We frequently witness some of the most excruciating moments in the history of our business lives when business owners discover the news that their company is not in saleable condition. The silence in the room says it all. It’s devastating for a business owner to hear from brokers or mergers and acquisitions professionals that he or she needs to do a little (OK – a lot!) ‘spring cleaning’, and make a few changes. ARGHH! All they want to do is find a buyer – yesterday! Even if you want to, you can’t make the kinds of changes a buyer seeks within a scant few months. In addition, you can’t go about it in a way that will lessen the risk for the buyer.
By reading Fast-Track Secrets for Making Your Business Saleable, you will discover what to do, and why you can’t make such changes in a big hurry during the most stressful event of your life.
Sounds like a lot to cram into your brain, doesn’t it? It doesn’t have to get to this point, though! Don’t live with all that angst, risk and drama! Choose to learn how to prepare your company so you can claim your wealth, and then work through the steps for two-to-four years, so you get what you really want, when you want it!
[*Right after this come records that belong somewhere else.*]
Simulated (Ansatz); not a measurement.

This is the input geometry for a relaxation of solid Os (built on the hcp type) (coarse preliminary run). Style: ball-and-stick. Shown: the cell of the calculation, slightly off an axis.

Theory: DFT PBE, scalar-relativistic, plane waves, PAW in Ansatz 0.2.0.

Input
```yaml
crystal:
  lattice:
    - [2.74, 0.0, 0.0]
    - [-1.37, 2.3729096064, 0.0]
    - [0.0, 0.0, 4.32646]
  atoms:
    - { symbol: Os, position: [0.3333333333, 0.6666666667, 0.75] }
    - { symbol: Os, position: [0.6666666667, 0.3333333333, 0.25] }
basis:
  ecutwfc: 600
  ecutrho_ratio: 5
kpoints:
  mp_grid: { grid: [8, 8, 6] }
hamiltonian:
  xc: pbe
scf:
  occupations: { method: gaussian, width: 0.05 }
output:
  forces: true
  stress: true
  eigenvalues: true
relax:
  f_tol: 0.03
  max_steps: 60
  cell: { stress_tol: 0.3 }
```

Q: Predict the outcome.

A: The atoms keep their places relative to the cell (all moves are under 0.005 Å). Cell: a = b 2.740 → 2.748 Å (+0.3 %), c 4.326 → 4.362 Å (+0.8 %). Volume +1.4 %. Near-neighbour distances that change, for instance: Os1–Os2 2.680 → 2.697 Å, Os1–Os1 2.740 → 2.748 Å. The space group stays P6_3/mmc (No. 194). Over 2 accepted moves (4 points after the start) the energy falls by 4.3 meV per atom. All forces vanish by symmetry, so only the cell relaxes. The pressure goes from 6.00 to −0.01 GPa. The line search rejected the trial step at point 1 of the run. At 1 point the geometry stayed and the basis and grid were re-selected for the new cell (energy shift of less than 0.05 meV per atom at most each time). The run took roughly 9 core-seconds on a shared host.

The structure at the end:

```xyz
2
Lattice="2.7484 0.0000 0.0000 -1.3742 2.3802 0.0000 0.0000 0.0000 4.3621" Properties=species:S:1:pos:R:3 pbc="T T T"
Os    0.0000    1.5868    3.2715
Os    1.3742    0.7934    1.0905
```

Being saleable depends on many complex factors that are at the heart of this book. Your exit strategy determines the elements needed for saleability.
Think about being saleable the same way you would think about your home being saleable. It is saleable if there is a willing buyer for your home’s qualities and unique characteristics. Your house has to appeal to a buyer who wants everything your house represents. Of all the potential buyers in the market at any given time, only a subset will want what your home offers. Increase the desirability factors and you increase the percentage of interested buyers.
While becoming saleable may seem like a project for the future, doing the work now has far bigger, immediate benefits in store for those of you who make the decision to become saleable.
Want to know what’s possible when you prepare and implement the saleability blueprint to transition the ownership of your business?
   •   Employees take on more responsibility for management, sales, operations and organizational development, thereby leaving you free to lead strategy.
   •   The issues that plague your profitability become ‘reminiscing stories’ with the managers who help you fix the leaks.
   •   The base of customers grows, and their loyalty to your brand expands; the headaches that keep you up at night transform into solutions, making you leap out of bed in the morning.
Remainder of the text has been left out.